These tasty, hand held Latin style turnovers are a great way to use leftovers. Why not fill them with your Thanksgiving leftovers, baked chicken and even roasted vegetables. By trial and error I’ve learned a few important tips. Don’t over stuff with filling or else it’s difficult to fold the dough over without tearing it. Also, it only takes a tiny bit of water around the edges to create a nice seal. Think in terms of the amount of moisture on a postage stamp. A little goes a long way. Adding too much water will make the dough soggy. Whichever ingredients you choose as your filling, enjoy empanadas as a party food or a meal.
Servings: makes 16
2 cups cooked turkey, finely chopped
2 cloves garlic, minced
½ teaspoon salt
½ teaspoon black pepper
1 teaspoon cumin
4 oz. (1 cup) mozzarella cheese, grated
2 pastry crusts (or 2 refrigerated pastry crusts)

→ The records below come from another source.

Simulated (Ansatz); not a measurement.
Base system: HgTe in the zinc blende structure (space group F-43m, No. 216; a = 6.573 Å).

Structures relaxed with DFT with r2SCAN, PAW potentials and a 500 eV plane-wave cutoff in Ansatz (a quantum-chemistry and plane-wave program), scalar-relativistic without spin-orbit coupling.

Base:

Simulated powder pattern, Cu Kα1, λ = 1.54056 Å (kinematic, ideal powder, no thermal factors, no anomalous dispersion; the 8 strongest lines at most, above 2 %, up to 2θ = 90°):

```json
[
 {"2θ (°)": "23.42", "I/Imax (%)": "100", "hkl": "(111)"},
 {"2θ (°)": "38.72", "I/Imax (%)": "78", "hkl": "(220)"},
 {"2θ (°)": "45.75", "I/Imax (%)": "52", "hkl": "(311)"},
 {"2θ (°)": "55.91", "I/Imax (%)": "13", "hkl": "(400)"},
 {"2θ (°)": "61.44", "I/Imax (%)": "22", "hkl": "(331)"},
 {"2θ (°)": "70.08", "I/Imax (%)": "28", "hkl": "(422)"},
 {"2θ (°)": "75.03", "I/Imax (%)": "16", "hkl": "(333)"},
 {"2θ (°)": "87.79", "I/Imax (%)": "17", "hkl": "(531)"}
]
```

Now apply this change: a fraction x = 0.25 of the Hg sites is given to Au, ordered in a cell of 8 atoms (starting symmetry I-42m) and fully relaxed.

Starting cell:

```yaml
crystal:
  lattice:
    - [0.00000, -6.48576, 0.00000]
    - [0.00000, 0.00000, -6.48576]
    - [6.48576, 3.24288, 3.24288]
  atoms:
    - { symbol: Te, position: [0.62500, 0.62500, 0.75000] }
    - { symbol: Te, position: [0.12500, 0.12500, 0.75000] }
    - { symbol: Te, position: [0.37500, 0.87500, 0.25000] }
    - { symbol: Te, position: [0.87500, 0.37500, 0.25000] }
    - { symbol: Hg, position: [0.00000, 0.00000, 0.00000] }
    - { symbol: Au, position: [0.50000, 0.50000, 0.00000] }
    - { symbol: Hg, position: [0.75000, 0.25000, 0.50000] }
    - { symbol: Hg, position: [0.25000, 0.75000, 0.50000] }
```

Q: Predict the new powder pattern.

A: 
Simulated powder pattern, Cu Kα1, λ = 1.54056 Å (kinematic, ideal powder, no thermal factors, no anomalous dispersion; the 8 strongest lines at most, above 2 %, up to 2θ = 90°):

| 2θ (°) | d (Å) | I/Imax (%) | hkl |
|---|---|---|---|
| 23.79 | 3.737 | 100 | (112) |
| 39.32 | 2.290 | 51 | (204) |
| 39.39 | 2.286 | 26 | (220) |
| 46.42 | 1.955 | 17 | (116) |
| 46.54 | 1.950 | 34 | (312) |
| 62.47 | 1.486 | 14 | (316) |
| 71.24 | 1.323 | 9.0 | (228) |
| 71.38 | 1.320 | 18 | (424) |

Tap water to moisten pastry edges
1. Preheat oven to 350°. Line a baking sheet with parchment paper or a silicone mat.
2. In a medium bowl mix turkey, garlic, salt, pepper and cumin together. Add cheese and mix well. Set the filling aside.
3. On a floured surface roll out 1 pastry crust to a10x16” rectangle. Cut in half lengthwise. Cut each half crosswise into quarters for your pastry rectangles. Repeat with remaining pastry crust.
4. Place about a 2 Tablespoon scoop of filling in the center of each pastry rectangle. Dip your fingertips in water then lightly moisten the edges of the pastry crust with your fingertips. Fold pastry crust over, and press edges to seal. Press with fork tines to seal, and trim any excess dough. Empanadas can also be sealed with a rope twist border. Transfer to the prepared baking sheet. Place in freezer for 10 minutes to help the empanadas hold their shape while baking.
5. In a small bowl beat the egg. Brush each empanada with the beaten egg. Bake until the pastry crust is golden brown, 25-35 minutes.
6. Using a spatula, transfer to cooling rack for 5 minutes, and serve warm.
Do Ahead: Empanadas can be assembled, but not baked, 1 week ahead. Simply cover and freeze. Thaw for 15 minutes, brush with egg wash and bake as directed.